My experience is not unique: Statistics show that 36 percent of Americans have nothing saved for retirement, and the average retirement savings of a 50-year-old is just over $43,000. As a former stockbroker, I’ve been asked often how to succeed at retirement planning, and I usually offered the tips below.

1. Don’t Let Your Starting Amount Hold You Back

One of the most common beliefs with investing for retirement is that you need to start with a lot of money. Of course, having more is better, but starting with less should not hold you back. When you delay your retirement planning, you lose out on the biggest ally — time.

Think of saving for retirement as a marathon, not a sprint. It’s less important to get a fast start out and more important that you pace yourself for the long haul. If you start to invest with little money now, you will develop a discipline that will help your retirement planning in the long run and give your money more time to grow.

Many online brokerages have minimum opening account balances of $1,000 or less. Less traditional, though still good, options like ShareBuilder from Capital One (COF) or Motif Investing allow you to start investing for as little as $250.

2. Be Cheap About Fees

Among the biggest impediments to building up your retirement nest egg are fees, such as the commissions associated with buying and selling individual stocks, or the “load” and management fees charged by mutual funds or exchange-traded funds.

I’ve spoken to many investors who had no clue what fees they were paying on their retirement accounts. Let’s consider Fidelity Investments: It’s a top-notch brokerage that does a great job serving clients’ retirement needs. However, the average Fidelity customer pays just over $900 a year in fees. How can you keep your costs well below that level? By being an informed investor.

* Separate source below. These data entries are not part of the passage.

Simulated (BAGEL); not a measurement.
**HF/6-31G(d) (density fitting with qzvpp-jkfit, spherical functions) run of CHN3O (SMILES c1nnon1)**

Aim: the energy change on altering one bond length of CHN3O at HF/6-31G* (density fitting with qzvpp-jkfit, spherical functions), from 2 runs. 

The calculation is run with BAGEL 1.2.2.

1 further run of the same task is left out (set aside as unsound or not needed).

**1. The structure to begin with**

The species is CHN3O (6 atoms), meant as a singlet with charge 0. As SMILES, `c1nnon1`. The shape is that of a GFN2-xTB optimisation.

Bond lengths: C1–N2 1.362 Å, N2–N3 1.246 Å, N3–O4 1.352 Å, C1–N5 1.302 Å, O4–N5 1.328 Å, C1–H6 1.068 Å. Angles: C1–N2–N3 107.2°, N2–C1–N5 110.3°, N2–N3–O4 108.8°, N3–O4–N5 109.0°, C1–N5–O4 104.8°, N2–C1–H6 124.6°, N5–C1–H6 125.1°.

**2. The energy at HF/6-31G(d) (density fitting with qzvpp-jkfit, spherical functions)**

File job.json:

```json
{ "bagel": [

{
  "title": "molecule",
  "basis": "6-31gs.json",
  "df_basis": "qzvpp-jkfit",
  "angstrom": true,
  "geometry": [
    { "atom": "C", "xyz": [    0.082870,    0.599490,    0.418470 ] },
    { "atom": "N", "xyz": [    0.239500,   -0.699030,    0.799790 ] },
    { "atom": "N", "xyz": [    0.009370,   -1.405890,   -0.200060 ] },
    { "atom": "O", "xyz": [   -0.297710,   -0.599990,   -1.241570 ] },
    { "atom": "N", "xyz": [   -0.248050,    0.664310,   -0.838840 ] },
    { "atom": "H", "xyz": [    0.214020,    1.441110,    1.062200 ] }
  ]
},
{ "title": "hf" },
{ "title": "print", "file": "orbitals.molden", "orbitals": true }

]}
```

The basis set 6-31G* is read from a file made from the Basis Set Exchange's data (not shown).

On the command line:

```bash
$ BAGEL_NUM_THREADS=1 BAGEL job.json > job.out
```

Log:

Instead of picking actively managed funds that charge high fees, select lower-priced passively managed index funds. (Research shows that higher-cost funds don’t produce better returns than lower-cost ones.)
If you like to trade stocks within your retirement portfolio, either decrease your number of trades or ask your brokerage to charge you a lower commission. If you give your brokerage enough business, it will gladly grant your request.
Take advantage of lower-priced funds within your company-sponsored 401(k). If there aren’t any, ask your benefits managers to add some.

3. Reject Fear

“Time is your friend; impulse is your enemy,” Vanguard Group founder John Bogle once said. I love that quote. The stock market is horribly irrational. It could be argued that the market moves on 90 percent emotion and 10 percent reason. And when the bulk of your retirement is riding on how that mercurial beast behaves, it can be difficult to not let fear get the best of you. But consider what giving in to those emotions has cost investors over the past five or six years. When the market plunged at the start of the Great Recession, millions fled stocks — selling low and losing huge. Then, still fearful, large percentages of them stayed away from Wall Street and missed the rebound, costing them all the profits they could have made as the major indexes returned to (and surpassed) their previous highs.

What Bogle is saying is to let time do its thing. Don’t give into impulse or emotion when it comes to your investments; it’ll only harm you in the long run.

Instead, ride the wave. Buy and hold. Take advantage of dollar-cost averaging, so that stock dips become opportunities, rather than cues to panic. Not only will this put you ahead in the retirement planning game, it’ll also avail you to potential opportunities to bolster your portfolio. It can be difficult to remove emotion from your investing, especially when it comes to saving for retirement, but your portfolio will be much better served by allowing reason to dictate it.